Wednesday, April 8, 2009

I Got Nothin'

A long-time aspiration of mine has been to write a novel. To create an original and engaging story filled with quirky characters that readers grow to love and care for. The problem is, it takes a long time to write a novel - sometimes years, and I just don't have the attention span to support that kind of commitment. I've considered trying my hand at short stories, but even that seems too daunting a prospect. And so here I am, writing blog posts: easily digestible bits of drivel that I can spew out in a few paragraphs and be done with.

Embarrassingly, I am often unable to come up with a topic that warrants even a single paragraph of fluff to frame it. Such is the case today. So, rather than making a futile attempt at cohesiveness, I am simply going to regail you with unrelated tidbits of thought. I've done my best to make them sound like wise sayings, in the hopes of one day finding myself cited in the "Quotes of the Day" on Google. After all, what have we, if not our dreams to cling to.

Crack: It’s killing our children and immortalizing our bells.

To everything there is a season. Except spotted owls; they’re endangered.

The surest cure for hiccups is to count to a billion by tenths.

Statistically speaking, you are much more likely to die of a heart attack than in a plane crash. Of course, that’s also true of your pilot.

Roses are red, violets are blue,
They’re eaten by horses, and turned into poo (which is kind of greenish brown).

A bird in the hand is worth two in the bush. So, before you go grabbing a wild bird with your bare hand, think about the market value of two birds in a bush.

Tofu is like life support. It will keep you alive, but is it really worth it?

All men are created equal. All women are created greater than.

Laugh and the world laughs with you; weep, and you weep alone - unless you’re on Extreme Makeover: Home Edition.

In business, the whole is greater than the sum of all its parts. In golf, the sum of all its pars is greater than the holes.

In heaven you will sing praises for eternity to the Most High while surrounded by angels. Hell is the same, only the guy next to you will be playing air guitar.

A cry for help from a proud man rarely comes in the form of words; especially if that proud man is tied up and gagged in the trunk of his kidnapper’s car.

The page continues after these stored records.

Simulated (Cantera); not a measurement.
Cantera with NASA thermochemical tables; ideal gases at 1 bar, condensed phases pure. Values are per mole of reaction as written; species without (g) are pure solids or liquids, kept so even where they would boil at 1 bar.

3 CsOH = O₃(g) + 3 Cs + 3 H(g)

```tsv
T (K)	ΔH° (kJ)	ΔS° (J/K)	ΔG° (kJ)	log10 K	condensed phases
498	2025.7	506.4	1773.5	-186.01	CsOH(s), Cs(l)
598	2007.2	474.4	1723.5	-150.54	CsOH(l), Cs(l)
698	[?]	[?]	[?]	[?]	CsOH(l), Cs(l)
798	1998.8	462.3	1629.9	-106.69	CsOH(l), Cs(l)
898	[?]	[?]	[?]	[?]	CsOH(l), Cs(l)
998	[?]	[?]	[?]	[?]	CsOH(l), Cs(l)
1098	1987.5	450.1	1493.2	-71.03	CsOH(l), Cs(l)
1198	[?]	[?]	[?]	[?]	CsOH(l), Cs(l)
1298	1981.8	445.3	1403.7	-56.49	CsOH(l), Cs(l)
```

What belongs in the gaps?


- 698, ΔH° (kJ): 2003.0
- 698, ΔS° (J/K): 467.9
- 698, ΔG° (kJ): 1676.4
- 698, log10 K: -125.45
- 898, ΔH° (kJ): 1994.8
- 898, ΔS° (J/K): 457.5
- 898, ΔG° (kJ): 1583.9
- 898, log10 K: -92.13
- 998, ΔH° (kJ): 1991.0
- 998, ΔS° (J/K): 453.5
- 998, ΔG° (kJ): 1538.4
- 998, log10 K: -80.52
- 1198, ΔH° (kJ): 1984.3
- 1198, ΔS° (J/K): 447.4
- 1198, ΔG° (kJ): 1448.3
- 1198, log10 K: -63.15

Death is the great equalizer, but Sony makes a pretty decent one too.

I lived in Las Vegas for eight years, and never once got up the courage to try my luck at the roulette wheel. I can’t even imagine how the guys in Russia do it.

Problems are like clouds. They can be daunting, and sometimes seem to cover the whole world. But, if you can just work your way up through them, you’ll see the sun again - then fall 30,000 feet.

The ant is the strongest organism on the planet – able to lift up to 50 times its own weight. I can crush 5 ants with my pinky. Step off punk.

2 comments:

Hill Family said...

You made us laugh again. Thanks. Does this mean you now have internet at home or are you just trying to find things to do at work? Either way, keep it up.

Love Dad

Andy Porter said...

OK...Rarely am i really laughing out loud when I type lol, but this time it's actually true. My personal favorites are the pilot/heart attack, the falling 30,000 ft. and crushing the ant. I mean honestly, you should be writing for sitcoms. Have you ever considered that?
You are so witty. Do you know what saying bugs me a little? "slow and steady wins the race". Bull. I've been in a race....and fast and steady always wins.